Mule 03-09-2008 09:41 PM

Have you tried pulling the 512's & just running the 1gbs?

rammstein 03-09-2008 10:16 PM

Yeah, when I pull the 512s is when the hell beeps occur. :D

Dave- thanks for the PM- I am D/Ling it so if I need it I have it, but yeah, it probably can't help me.

On a side note- it definitely can't help me until I figure out why after I installed my video card that my CD boot device is no loner found... strange (especially because it works, so its not like I knocked a wore or something).

Thanks all for the help- looks like I will try going to the store tomorrow and exchanging for something else.

slodave 03-09-2008 10:36 PM

It's not just for memory. ;) It's bootable and you can also run it under Windows.

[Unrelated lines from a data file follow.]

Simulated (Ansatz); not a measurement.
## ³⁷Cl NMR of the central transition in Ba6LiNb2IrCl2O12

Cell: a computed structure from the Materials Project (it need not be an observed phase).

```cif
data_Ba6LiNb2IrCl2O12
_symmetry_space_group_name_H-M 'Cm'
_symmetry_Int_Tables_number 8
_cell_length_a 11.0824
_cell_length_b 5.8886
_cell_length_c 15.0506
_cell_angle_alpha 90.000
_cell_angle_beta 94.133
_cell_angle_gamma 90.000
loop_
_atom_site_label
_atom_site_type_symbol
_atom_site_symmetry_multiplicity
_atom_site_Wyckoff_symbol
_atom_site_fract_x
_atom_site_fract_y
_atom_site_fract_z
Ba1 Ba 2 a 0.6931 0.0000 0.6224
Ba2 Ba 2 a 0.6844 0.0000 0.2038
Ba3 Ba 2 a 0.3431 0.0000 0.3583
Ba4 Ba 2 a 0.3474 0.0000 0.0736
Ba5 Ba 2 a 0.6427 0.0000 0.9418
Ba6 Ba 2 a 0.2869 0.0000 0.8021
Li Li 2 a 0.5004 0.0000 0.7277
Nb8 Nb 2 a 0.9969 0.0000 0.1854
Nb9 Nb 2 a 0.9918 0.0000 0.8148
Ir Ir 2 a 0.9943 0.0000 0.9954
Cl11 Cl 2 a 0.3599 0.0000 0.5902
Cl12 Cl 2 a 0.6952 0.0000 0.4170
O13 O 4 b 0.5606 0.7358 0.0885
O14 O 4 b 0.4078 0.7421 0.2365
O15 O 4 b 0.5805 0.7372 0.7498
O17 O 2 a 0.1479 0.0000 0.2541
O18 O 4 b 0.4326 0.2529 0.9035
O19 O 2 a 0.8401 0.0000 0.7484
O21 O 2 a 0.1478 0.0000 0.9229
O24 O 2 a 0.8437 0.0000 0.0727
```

rammstein 03-10-2008 09:25 AM

Eureka!
 
Thank you all for the help.

So here's the deal- my motherboard said it could support PC2-3200 and PC2-4200. The RAM I bought was PC-5300, but it claimed to be backwards compatible. Either it wasn't, or it was just bad ram (hard to believe BOTH sticks were bad though).

The solution was to exchange for two 1-gig sticks of PC2-4200 (this time brand is Corsair). Snapped them in, booted, and perfect.

The downside is that the 2 512 sticks are PC2-3200, which means they all run that way (I lose out on some speed). How much better would it be to upgrade the old ones too?

Anyhow, the difference is quite pronounced while gaming. The combination of a real video card and 2 more gigs of ram really pulled things together nicely.

As for the booting issue, for whatever reason the BIOS decided to start looking for a floppy drive on booting. I have never had a floppy drive. Anyhow, disabled that and for the moment it is smooth sailing.

Neilk 03-10-2008 09:38 AM

You wrote"
Slot 'CHANNEL A DIMM 0' has 512 MB
Slot 'CHANNEL B DIMM 0' has 512 MB
Slot 'CHANNEL A DIMM 1' is Empty
Slot 'CHANNEL B DIMM 1' is Empty"

I am not sure that it matters anymore since the 4 sticks aren't matched. But it is best to keep the 512mb sticks in one channel and the 1Gb sticks in another channel.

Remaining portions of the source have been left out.